Universal Display – What we expected & what we got – Part 2
1. Color relating to the expiration/renewal of the Samsung Display (pvt) IP license and material supply agreements
2. A continuing increase in emitter sales, particularly red emitter
3. Some incremental improvement in LG OLED TV royalty
4. An increase in non-Korean product sales
5. A realistically optimistic view on 2017 sales that has some correlation to OLED capacity growth
4. An increase in non-Korean product sales – In this case, we are looking for growth from customers outside of South Korea, where UDC’s two primary customers Samsung Display and LG Display (LPL) are located. While UDC has agreements of varying types with almost every OLED producer, developer, or R&D project, the OLED industry is currently based on these two suppliers, who we believe currently represent 90.7% of raw OLED capacity and 92.8% of currently available OLED capacity (see Fig.1 below). That said, the longer-term objective for both the industry and UDC is to broaden that supplier base and to that end we watch ‘non-South Korean’ sales as an indicator of progress in customer diversification. We look at customer breakdown and regional metrics for help in understanding that growth, as can be seen in Fig.2 and Fig.3
BOE (200725.CH) is right at the cusp of becoming a commercial OLED producer, and as such is using more OLED materials to produce test runs, samples, and small quantities of OLED devices for potential customers, which we believe represents much of the incremental growth seen in the China region. That said, there are a number of other Chinese OLED producers that are either in low level production or are ramping capacity in 2017, 2018, and 2019, which would lead us to believe that China, as a percentage of UDC’s sales, should continue to grow over the next three years. That said, material usage growth comes from increasing capacity, but more realistically from utilized capacity and from customer demand. When a new OLED fab opens, it does not start producing with equipment at 100% of efficiency or capacity and more so, produces what is needed for customers, and in the early stages of OLED mass production, product yields are particularly low, especially for new producers.
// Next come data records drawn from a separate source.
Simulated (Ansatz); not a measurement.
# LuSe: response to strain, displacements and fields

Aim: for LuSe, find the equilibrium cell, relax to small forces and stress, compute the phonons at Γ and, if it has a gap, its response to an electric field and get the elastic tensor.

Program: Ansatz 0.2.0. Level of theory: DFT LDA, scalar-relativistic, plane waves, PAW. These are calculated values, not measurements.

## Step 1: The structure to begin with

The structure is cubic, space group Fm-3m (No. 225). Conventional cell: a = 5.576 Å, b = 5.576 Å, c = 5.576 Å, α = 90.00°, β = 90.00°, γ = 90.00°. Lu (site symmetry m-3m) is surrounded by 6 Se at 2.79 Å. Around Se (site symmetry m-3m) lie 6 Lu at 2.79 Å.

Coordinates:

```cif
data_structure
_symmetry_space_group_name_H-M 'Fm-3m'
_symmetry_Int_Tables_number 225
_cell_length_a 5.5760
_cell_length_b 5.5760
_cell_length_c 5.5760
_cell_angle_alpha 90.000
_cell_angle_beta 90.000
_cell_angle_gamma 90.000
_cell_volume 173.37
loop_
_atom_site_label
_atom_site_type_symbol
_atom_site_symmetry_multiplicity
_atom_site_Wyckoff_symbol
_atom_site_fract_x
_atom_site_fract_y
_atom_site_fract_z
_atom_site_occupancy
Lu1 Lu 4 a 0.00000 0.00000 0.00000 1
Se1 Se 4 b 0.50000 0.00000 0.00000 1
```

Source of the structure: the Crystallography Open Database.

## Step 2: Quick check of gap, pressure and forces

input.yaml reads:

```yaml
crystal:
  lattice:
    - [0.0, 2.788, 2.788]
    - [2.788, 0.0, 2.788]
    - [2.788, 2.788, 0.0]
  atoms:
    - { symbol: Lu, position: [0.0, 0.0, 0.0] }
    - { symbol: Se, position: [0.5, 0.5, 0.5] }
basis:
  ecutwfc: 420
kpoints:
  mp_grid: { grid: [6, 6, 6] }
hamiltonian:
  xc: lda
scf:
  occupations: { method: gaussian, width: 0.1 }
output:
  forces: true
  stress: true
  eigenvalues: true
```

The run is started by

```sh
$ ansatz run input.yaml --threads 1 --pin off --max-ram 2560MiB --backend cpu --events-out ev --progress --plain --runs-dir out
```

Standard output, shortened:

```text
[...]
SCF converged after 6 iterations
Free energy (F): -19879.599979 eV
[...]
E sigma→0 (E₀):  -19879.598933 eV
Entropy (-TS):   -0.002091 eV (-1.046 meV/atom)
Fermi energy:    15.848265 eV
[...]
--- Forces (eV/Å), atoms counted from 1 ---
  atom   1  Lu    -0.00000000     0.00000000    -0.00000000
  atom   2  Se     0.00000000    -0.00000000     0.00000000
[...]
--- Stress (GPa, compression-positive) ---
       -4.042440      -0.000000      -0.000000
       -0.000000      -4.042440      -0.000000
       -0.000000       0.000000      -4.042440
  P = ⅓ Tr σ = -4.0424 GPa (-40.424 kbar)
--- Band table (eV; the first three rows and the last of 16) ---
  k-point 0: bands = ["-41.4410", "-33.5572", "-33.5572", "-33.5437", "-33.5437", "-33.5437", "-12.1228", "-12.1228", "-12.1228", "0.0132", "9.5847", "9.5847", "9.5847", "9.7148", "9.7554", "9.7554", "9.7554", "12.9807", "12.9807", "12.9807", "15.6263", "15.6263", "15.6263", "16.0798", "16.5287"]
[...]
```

This leads us to continue to expect substantial growth from China over the next few years, but we also caution investors not to over-expect from the region as it is both new to the OLED space, and faces considerable competition from very well established South Korean producers. A conservative view on the growth from China would be the most logical path, and one that will likely lead to more accurate estimation of UDC’s ‘non-South Korean’ growth.
We believe that UDC guidance is based on a number of factors which include the timing of fab construction and expansion, the adoption of individual colors by customers, the adoption of new materials by customers, the efficiency of material usage by customers, and material pricing. These are each significant variables that can affect the sales flow throughout a quarter and for the full year, as it has in the past. We are concerned that only small variable changes could put the full year guidance in jeopardy, and hence the rather wide guidance range ($230m to $250m), and we caution investors that such variable deviations are more the norm than the exception in the OLED space, particularly those that are under the control of customers rather than suppliers like UDC.
We are currently adding additional variables to our OLED industry model to allow us to further define, and in this case down to individual OLED emitter materials, the effect they might have on UDC sales in 2017 and beyond. This is a complicated task and we expect will take a few additional weeks, but we expect that it will give a level of detail and flexibility in our model that will be able to track and predict UDC sales to a degree of accuracy that we believe would be unique. Stay tuned.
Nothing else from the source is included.